Another day, another gadget buffet
Cool VoIP and PSP apps and gadgets galore
TV to go on your PSP coming to UK
Sony’s CES presentation might have been high on gloss and short on content, but it did deliver some wonderful news for British PSP owners. Location Free TV – a very cool application for the handheld – is coming to the UK later in the year. Launched in the US in late 2005, Location Free TV enables PSP owners to watch remotely via Wi-Fi regardless of what is showing on their home TV. The system consists of a decoder box – which sells in the US for $350 – that plugs into any video device and a broadband connection.
The box then takes the video output and streams it over the web to the PSP. So, you can hook it up to your Sky box and wirelessly stream a live football game across continents, if you wish. Sounds like another very cool reason to invest in a PSP.

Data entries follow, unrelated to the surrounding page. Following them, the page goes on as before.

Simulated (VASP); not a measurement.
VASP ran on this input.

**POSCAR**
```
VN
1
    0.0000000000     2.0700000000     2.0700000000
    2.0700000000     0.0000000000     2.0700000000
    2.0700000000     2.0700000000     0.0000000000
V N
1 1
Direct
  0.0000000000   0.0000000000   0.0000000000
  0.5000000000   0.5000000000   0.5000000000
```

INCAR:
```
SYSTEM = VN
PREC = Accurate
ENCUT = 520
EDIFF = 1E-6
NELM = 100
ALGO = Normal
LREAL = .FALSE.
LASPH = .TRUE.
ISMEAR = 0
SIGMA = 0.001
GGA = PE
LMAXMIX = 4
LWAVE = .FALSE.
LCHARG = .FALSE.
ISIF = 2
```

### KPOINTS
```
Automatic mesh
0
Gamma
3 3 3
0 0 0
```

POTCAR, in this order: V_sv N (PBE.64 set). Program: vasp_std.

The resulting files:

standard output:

VoIP from any phone any time
eBay may have shelled out a an awful lot of money for Skype, but if CES is anything to go by it was cash very well invested. VoIP is everywhere, and Skype is making deals with everyone. One really cool new gadget which may help to edge VoIP even closer to the mainstream is the VoSKY Call Center from Actiontec. Its big advantage over traditional Skype systems is that you don’t have to be anywhere near a PC to use it. In fact, you can use it to make free Skype calls remotely from any phone, including your mobile.
The system revolves around a small device, the Call Center, which you connect to your PC and your phone jack. You can then use any phone anywhere (you don’t need Wi-Fi) to access the Call Center and make free Skype calls. It also has a facility to forward Skype calls to any number. So, in theory, you could receive Skype calls on your mobile. It sounds like a real innovation to us and we are further cheered by its cheapo price of just $69.95. Given that Actiontec has a reasonable presence in the UK, here’s hoping we get it soon.
Media management for kids
In the good old days, once Top Of The Pops was over your mum simply switched off the TV and sent you to bed. Now, however, kids need a Media Time Management System to ensure they don’t go all square eyed. The brainchild of a US start-up called Hopscotch Technology, the system revolves around a small box called B.O.B that is designed to limit the amount of time kids spend watching TV or playing computer games.
The box allows parents to set a certain amount of time per week and, once their kids have reached that limit, it switches the set off. It works with a PIN system and parents can limit the viewing time by the day or the week. Anyway, the company is rolling the device out in the spring in the US. No news on a UK launch yet.
JVC adds new hard disk cams
As expected, JVC is adding to its line-up of Everio hard disk-based camcorders. At CES it has announced four new models: a pair of 20 Gigabyte cams, the GZ-MG21 and GZ-MG27, and two 30 Gigabyte models, the GZ-MG37 and GZ-MG77. The big innovation for this year is that all the camcorders can be teamed up with a DVD burner for direct footage transfer, even if the owner doesn’t have a PC. JVC has also upped the transfer speed.
The top-end GZ-MG77 has a 1.9inch 2.3 mega pixel CDD, a 10x optical zoom lens and a 2.7inch monitor. The other three models have lower resolution 680k CCDs, but offer a more powerful 32x optical zoom. The 30 gig models can house between seven-37 hours of video storage with the 20 Giggers having 4.5-25 hours. All four models will be available in the US in February/March. There is, however, no sign of the promised HD-compatible Everio. Maybe that’ll follow later in the year. Sony also announced its first hard-disk cam at the show.
802.11g Wi-fi phone
Wi-fi is a pretty standard feature on smartphones these days, but the HyFi-110G from WNC has a couple of key advantages over its rivals. Firstly, the clamshell-design handset is pretty small for a Wi-Fi-endowed phone – think Sharp/Toshiba-style mobiles. Secondly, it is the first mobile we are aware of to feature the faster version of Wi-Fi, 802.11g. This makes it particularly nifty for video streaming or transferring files over a home network. It could also find a niche in streaming IPTV (TV via the web). The phone – which is due in the first half of 2006 – also features email, voice recording and a USB charger. Talk time is three hours while the battery lasts 70 hours on standby.